By the way, I’m pleased to say that I’ve felt no ill effects from handling the book (not yet, anyway …).

The contagion impacted many aspects of everyday life, not least theatre-going. William Shakespeare‘s players, The King’s Men, left London and went on tour to get away from the plague. In any case, theatres in London had been closed again, following the passing of a law by the Privy Council forcing theatres to close where more than thirty cases of plague had been reported in a week.

1606 was a time of great creativity for Shakespeare. He wrote three of his greatest plays in that year, including two of the ‘big four’ tragedies, Macbeth and King Lear. He also wrote Anthony and Cleopatra in that year; many critics have agonised over whether it, too, should be categorised as a tragedy, but it is generally agreed nowadays to be best referred to as one of the Roman plays. When thinking about the themes of Macbeth and King Lear in particular, we should bear in mind that in November of the previous year there had been an attempt to blow up the King and the entire parliament.

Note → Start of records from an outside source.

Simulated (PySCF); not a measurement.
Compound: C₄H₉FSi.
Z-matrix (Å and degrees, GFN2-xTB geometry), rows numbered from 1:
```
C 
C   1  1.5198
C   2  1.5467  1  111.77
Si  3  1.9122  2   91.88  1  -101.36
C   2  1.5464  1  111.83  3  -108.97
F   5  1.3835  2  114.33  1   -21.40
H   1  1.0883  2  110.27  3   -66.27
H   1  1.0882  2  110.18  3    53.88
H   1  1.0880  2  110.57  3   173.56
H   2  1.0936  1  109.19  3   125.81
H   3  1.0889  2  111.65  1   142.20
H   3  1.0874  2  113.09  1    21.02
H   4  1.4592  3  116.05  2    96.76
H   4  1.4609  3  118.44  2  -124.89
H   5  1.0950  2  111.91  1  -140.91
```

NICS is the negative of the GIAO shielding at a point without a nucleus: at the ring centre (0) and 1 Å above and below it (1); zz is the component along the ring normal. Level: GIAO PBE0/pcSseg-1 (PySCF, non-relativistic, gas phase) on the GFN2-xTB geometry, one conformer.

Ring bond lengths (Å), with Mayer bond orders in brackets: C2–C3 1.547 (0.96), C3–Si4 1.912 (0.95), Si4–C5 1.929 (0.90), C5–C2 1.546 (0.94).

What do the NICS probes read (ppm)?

The Gunpowder Plot was undertaken in protest at the failure of the new King James VI (James I of Scotland) to support Catholics, who had been persecuted by the preceding monarch, Elizabeth I. Until the accession of James, they had been hounded and forced to say Mass in hiding. Catholics had hoped that James I, whose wife was Catholic and who gave early signs of supporting the Catholic cause, would look on them more favourably. But after it became clear that this wasn’t to be, a number of plots were hatched to bring down the monarchy. The most well-known of these, the so-called Gunpowder Plot, was halted with the last-minute arrest of the plotters, notably Guy (Guido) Fawkes, who, along with seven other plotters (might we call them “terrorists” nowadays?) was executed by being hanged, drawn and quartered on this day, January 31st, in 1606.

The text of this contemporary engraving depicting the plotters, is written in Latin. Who knows – maybe some readers used Thomas Thomas’s dictionary to translate it into English?

With the plague ravaging the land, religious persecution provoking treasonous acts and even strange astronomical events (there had been a partial lunar and a total solar eclipse late the previous year), it’s hardly surprising that many people felt insecure. Shakespeare reflected this unease in both Lear and Macbeth. In Act I, Scene 2 of King Lear, first performed at Whitehall on 26th December, 1606, Gloucester says:

“These late eclipses in the sun and moon portend
no good to us: though the wisdom of nature can
reason it thus and thus, yet nature finds itself
scourged by the sequent effects: love cools,
friendship falls off, brothers divide: in
cities, mutinies; in countries, discord; in
palaces, treason; and the bond cracked ‘twixt son
and father. This villain of mine comes under the
prediction; there’s son against father: the king
falls from bias of nature; there’s father against
child. We have seen the best of our time:
machinations, hollowness, treachery, and all
ruinous disorders, follow us disquietly to our
graves. Find out this villain, Edmund; it shall
lose thee nothing; do it carefully. And the
noble and true-hearted Kent banished! his
offence, honesty! ‘Tis strange.”

I want to take good care of this book. Having spent many hours in the reading rooms of the British Library, sometimes, for instance, in a darkened room and wearing white gloves whilst carefully untying the ribbons holding together a treasured copy of a Daniel Defoe original, I know how delicate the pages and bindings are.

And therefore I also know that one should never judge a book by its cover; or, as Thomas Thomas himself might have written in a Latin translation of that old saying, “Fronti Nulla Fides”.